The way I understand it, a soul story is the one that’s a level deeper than the narrative that one would tell at a happy hour amongst acquaintances. It’s a bit less polished. It’s the one that isn’t influenced by the expectations of others. It’s the one that makes you more vulnerable. For me, it’s the one a step closer to the truth.
This is mine.
I missed the deadline to apply for the Open Doors Fellowship. I had the application written, but I didn’t know if it was the right time, or if it was right for me at all. What I did know was that after years of being frustrated and ostensibly powerless to make any impact on the Jewish Community – my Community – I had the chance to do something. To make a difference. To stop sitting on the sidelines.
So I hit send and hoped it wasn’t too late.
I determined that my goal for the Fellowship was to find disconnected, apathetic, and/or unengaged Jews and inspire them to connect, care, and engage. I wanted to “bubble up the Jews.” If it was easy as standing on the corner of 14th and U St. and singing, “Come out, come out wherever you are,” I would have done it. But, what I found instead through conversations and observations was that one or two bad experiences at a Jewish event was all someone needed to write off Jewish life for good. And, it’d be pretty hard to get ‘em back.
I called this my challenge.
A Jewish event full of Jews wasn’t going to be good enough to attract the disenfranchised. My hypothesis was that a Jewish event full of likeminded Jews with similar interests is what they wanted – a micro-community.
This resonated with me and was pretty validating, actually. My mom would send me articles all the time about this Jewish event or that happy hour. “Mom,” I’d say, “being Jewish isn’t a hobby of mine. I don’t want to just stand around with other Jews being Jewish together.”

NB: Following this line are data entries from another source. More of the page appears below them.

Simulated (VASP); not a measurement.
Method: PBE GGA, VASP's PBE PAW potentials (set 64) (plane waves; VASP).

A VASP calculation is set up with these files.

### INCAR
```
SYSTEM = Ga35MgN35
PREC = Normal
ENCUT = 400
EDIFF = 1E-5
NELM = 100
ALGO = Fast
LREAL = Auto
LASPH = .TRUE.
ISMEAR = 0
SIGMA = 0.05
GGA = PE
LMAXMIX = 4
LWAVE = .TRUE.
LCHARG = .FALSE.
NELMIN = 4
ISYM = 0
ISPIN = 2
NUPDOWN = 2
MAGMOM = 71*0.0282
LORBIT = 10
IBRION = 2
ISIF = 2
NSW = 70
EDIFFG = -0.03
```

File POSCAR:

So when it was time to think about my Fellowship capstone project, I held that micro-community concept tightly. I’m a Jew. I love Jewish rituals. And I like to ride bikes. I wonder if anyone else would be into riding bikes around the city with me, stopping for Havdallah, and then grabbing a drink? Surely there would be a few people.
As it turns out, there are many.
With the confidence, connections, and community building skills I received through my Fellowship, and supported by Gather the Jews and Sixth & I, I organized a Community Havdallah Bike Ride. And then another. Nearly 70 Jewish Young Professionals attended each of our first two rides, and we’re not slowing down. Now, we a have a planning committee full of dedicated lay leaders. We have people coming to ride that haven’t done Havdallah in years. We have committed Jews riding who haven’t been on their bike in years. I’m literally kvelling.
Out of a desire for connection, a community was born: DC Jews on Bikes. On August 15th, 2015 we’ll ride again, and I hope you’ll join us.
The biggest thing I’ve learned is that Jewish Community isn’t something that you join, it’s something that you build. My community is comprised of seekers, pray-ers, and, now, riders. I learned we are each empowered to build the community that we want, where we fit in. And we do it by walking through open doors.